VIII. The respondent's submissions may be summarised as follows :

Neither of the teachings of documents D1 and D2 was concerned with a solution to the problem that, due to unintentional production errors, some of the contact points of a mixed technology PCB might be displaced in relation to other contact points of the same PCB. Although D2 mentioned in the introductory part of the description that an alignment problem could arise from an unintentional variation in the position of alignment holes and contact pads, it avoided the problem by making use of alignment marks formed in the same manufacturing process as the contact pads of the PCB.

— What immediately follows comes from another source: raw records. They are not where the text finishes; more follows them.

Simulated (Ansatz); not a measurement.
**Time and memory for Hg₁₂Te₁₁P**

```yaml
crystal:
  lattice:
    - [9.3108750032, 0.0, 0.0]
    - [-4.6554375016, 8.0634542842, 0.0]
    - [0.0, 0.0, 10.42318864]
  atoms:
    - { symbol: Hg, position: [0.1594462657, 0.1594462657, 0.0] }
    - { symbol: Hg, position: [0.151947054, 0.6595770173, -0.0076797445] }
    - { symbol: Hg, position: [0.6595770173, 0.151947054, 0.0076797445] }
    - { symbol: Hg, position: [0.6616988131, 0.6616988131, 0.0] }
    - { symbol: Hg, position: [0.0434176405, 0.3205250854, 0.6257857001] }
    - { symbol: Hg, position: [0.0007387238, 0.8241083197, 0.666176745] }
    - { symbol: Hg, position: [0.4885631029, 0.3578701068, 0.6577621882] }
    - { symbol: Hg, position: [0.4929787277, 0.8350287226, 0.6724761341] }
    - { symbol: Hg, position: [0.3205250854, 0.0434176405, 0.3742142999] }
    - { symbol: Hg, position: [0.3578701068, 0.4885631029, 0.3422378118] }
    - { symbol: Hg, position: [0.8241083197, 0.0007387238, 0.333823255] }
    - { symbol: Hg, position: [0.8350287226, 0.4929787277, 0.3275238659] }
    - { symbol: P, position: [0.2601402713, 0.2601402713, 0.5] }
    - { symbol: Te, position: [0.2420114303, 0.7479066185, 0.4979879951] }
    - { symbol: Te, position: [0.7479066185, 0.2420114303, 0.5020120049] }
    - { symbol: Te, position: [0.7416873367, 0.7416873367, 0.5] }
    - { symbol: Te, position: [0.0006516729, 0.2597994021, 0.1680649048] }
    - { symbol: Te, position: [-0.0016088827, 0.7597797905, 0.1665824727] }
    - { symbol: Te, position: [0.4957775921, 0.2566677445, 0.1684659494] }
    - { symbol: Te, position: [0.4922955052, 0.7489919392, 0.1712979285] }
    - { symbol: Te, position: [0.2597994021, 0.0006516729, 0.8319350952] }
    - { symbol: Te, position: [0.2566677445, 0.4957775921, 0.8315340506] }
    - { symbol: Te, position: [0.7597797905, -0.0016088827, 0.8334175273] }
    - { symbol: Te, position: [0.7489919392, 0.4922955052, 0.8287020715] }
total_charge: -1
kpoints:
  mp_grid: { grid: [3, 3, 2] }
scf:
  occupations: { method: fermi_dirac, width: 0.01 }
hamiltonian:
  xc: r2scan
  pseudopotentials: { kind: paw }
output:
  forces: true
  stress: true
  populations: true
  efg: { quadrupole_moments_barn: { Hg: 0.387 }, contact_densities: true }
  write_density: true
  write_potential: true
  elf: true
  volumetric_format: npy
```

Contrary to the impression given by the appellant, D1 and D2 referred to related methods for setting contact elements of a test adapter. Hence, the claimed invention was not a mere combination, dictated by circumstances, of two different methods. Any other interpretation of the prior art teachings, as put forward by the appellant, was nothing but an inadmissible ex post facto analysis.

Reasons for the Decision

1. The appeal complies with the requirements of Articles 106 to 108 and Rule 64 EPC and is, therefore, admissible.

2. Amendments

2.1. Amended claims 1 and 6 are based on claims 1 and 6 of the patent as granted. The amendments concern in essence a limitation to a test set having one test adapter (instead of "one or two test adapters" or "at least one test adapter" according to claims 1 and 6 as granted) and the introduction of the features that the supporting element has adapter plates accommodating the contact elements and that it is at least one adapter plate accommodating a subset (S,S,S) of the contact elements (H,S) which is to a limited extent adjustable independently of the alignment means (T) and of the rest of the contact elements of the test adapter.

The amendments serve to remove an ambiguity and to define more precisely the fact that subsets of contact elements of a single adapter are adjustable independently from each other. They are originally disclosed in the context of the description of the sole embodiment of Figure 3.

2.2. Dependent claims 2 to 5 and 7 to 12 correspond to claims 2 to 5 and 8 to 10 and 12 to 14, respectively, of the patent as granted, their terminology being adapted to that of the independent claims.

2.3. As regards the amendments, the appellant has not raised any objections under Articles 123(2) and (3) EPC and the Board sees no reason to judge the matter differently.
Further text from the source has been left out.